Validation

Idea validation mistakes founders keep making

Most failed validation isn't a lack of effort — it's effort pointed the wrong way. Here are the mistakes that produce false confidence and how to avoid them.

The Cadenly TeamUpdated June 27, 2026

Founders who skip validation entirely are rare; founders who validate badly are everywhere. The effort is real, but it's aimed wrong, and it produces something more dangerous than no signal — false confidence. Here are the mistakes that do it.

Asking friends and family

"My friends all said it's a great idea." Of course they did — they like you. Feedback from people who care about your feelings is contaminated by politeness and has almost no predictive value. Validation has to come from your actual target market: strangers who have the problem and no reason to spare your feelings.

Leading questions

"Wouldn't it be useful to have a tool that does X?" Almost everyone says yes, because the question is built to extract a yes. You've learned nothing except that people are agreeable. Ask about past behavior instead: "Walk me through the last time you dealt with this problem." Behavior is honest; hypotheticals are flattering.

Confirmation bias

This is the root mistake under all the others. Founders go looking for evidence the idea is good and, because they're motivated, they find it — overweighting the encouraging signals and explaining away the discouraging ones. The antidote is a deliberate inversion: ask "what would have to be true for this to fail, and how can I check for it?" Treat validation as an attempt to kill the idea. The ideas that survive a genuine attempt to disprove them are the ones worth building.

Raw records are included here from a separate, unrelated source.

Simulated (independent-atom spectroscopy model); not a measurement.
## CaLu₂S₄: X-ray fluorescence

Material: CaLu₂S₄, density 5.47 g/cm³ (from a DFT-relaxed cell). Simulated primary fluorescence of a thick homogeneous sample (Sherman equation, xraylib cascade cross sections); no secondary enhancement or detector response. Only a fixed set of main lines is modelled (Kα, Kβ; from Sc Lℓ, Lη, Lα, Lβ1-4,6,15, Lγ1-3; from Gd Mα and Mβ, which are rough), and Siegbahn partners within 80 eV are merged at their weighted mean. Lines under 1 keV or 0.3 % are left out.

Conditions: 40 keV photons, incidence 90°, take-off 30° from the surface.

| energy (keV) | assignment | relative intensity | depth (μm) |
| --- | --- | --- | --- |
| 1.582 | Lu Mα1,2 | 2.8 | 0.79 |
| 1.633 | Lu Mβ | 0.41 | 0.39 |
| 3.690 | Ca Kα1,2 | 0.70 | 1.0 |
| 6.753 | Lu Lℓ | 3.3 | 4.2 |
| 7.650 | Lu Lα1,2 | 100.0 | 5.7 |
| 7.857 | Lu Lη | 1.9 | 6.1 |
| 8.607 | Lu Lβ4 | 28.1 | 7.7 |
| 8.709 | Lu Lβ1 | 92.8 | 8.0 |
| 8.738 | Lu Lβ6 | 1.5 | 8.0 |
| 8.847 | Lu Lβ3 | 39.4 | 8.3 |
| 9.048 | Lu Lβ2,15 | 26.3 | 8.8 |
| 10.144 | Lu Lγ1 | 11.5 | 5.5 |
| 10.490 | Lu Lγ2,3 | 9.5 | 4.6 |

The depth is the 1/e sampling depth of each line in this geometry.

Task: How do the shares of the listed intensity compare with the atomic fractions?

Ignoring willingness to pay

Validating that people like something while never testing whether they'll pay is how you build a beloved product with no business. Likeability and willingness to pay are different variables; test both, and weight the second more heavily.

Testing too broad an audience

If you test with "everyone," your signal is mud — some love it, some hate it, and you can't tell why. Narrow to a specific, reachable segment first. Clear audience definition is what makes validation results legible; a tight "no" from the right segment is more useful than a fuzzy "maybe" from everyone.

Key takeaways
  • Asking friends and family gives you politeness, not validation.
  • Leading questions produce the answers you want, not the truth.
  • Validation means seeking disproof — confirmation bias is the core enemy.
  • Testing too broad an audience muddies every signal; narrow the segment first.